National and International Publications

A review of publications on Industrie 4.0 approves the concept has spread world-wide and influenced other sectors, e.g. health, Logistics 4.0, and Agriculture 4.0. Similar programs have been established in the United States, Japan, China, India, South Korea, Brazil, and in many developing countries by taking into account specific national perspectives (Zhong, R.Y., Xu, X., Klotz, E., Newman, S.T. 2017). Masdefiol, R., del Mar, Stävmo, F. (2016) have checked the feasibility to implement Industrie 4.0 in Sweden. The academic community is committed to stimulate R&D, conferences, studies, and publications on implementing digital technologies in economic sectors (Gausemeier, J., Klocke, F., 2016).

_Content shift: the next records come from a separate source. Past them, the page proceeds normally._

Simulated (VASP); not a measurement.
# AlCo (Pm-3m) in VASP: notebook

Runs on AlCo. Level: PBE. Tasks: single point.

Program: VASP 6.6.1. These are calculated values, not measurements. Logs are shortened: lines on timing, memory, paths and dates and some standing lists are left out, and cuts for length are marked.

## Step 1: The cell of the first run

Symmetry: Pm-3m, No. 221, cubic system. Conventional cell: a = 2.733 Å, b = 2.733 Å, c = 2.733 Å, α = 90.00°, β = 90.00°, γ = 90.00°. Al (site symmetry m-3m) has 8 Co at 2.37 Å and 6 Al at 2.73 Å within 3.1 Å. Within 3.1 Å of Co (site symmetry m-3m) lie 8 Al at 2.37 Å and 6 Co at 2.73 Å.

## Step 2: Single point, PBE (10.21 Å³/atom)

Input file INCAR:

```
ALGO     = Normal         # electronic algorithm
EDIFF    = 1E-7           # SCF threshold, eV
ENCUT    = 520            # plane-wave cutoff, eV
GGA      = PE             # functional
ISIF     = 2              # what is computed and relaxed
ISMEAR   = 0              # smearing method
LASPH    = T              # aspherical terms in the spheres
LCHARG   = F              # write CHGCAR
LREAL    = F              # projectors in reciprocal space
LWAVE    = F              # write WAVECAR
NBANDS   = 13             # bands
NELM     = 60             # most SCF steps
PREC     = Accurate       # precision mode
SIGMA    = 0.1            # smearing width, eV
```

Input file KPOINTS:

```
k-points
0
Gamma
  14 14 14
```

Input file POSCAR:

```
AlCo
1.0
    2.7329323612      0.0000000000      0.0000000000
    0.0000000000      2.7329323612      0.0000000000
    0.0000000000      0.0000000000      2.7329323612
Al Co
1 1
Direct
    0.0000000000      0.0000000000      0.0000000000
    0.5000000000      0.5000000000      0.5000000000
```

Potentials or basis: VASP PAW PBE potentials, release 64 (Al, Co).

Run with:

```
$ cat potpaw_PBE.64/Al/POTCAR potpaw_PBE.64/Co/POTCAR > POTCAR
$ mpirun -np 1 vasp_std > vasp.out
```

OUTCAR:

Balasingham, K. (2016), however, emphasizes in his thesis that the implementation of the new technologies in SMEs “is not discussed excessively”. Most companies and organizations have not yet implemented the new digital technologies. The bulk of publications is still provided by the German Government, the EU Commission, and public research institutes. Academic publications focus on reports and analyzes of official papers on this topic and on technical descriptions of the innovations. (Friedrich-Ebert-Foundation, 2018)

Key Terms in this Chapter

3D Printer Technology: Can apply all types of pulverized solid materials, including pulverized metals, for printing physical products also of large size.

Digital Infrastructure: Is set up by digital software, servers, and physical global and local networks.

Additive Manufacturing: Describes a digitized production process and digitized products in manufacturing.

Industrie 4.0: Is a German term used as a name of an official internet platform and as a label of digital technologies in manufacturing industries.

Smart Factories: Are digitized intelligent factories using additive manufacturing and robotics.

Robotics: Deals with the design, construction, operation, and application of robots and the computer systems for their control information processing.

Energetic Infrastructure: Is set up by power stations, long range power lines and regional and local grids for electricity.

Cyber Physical Systems: Are being set up by the internet of things that are machines, employees, products, and products facilities being digitally interconnected by the internet.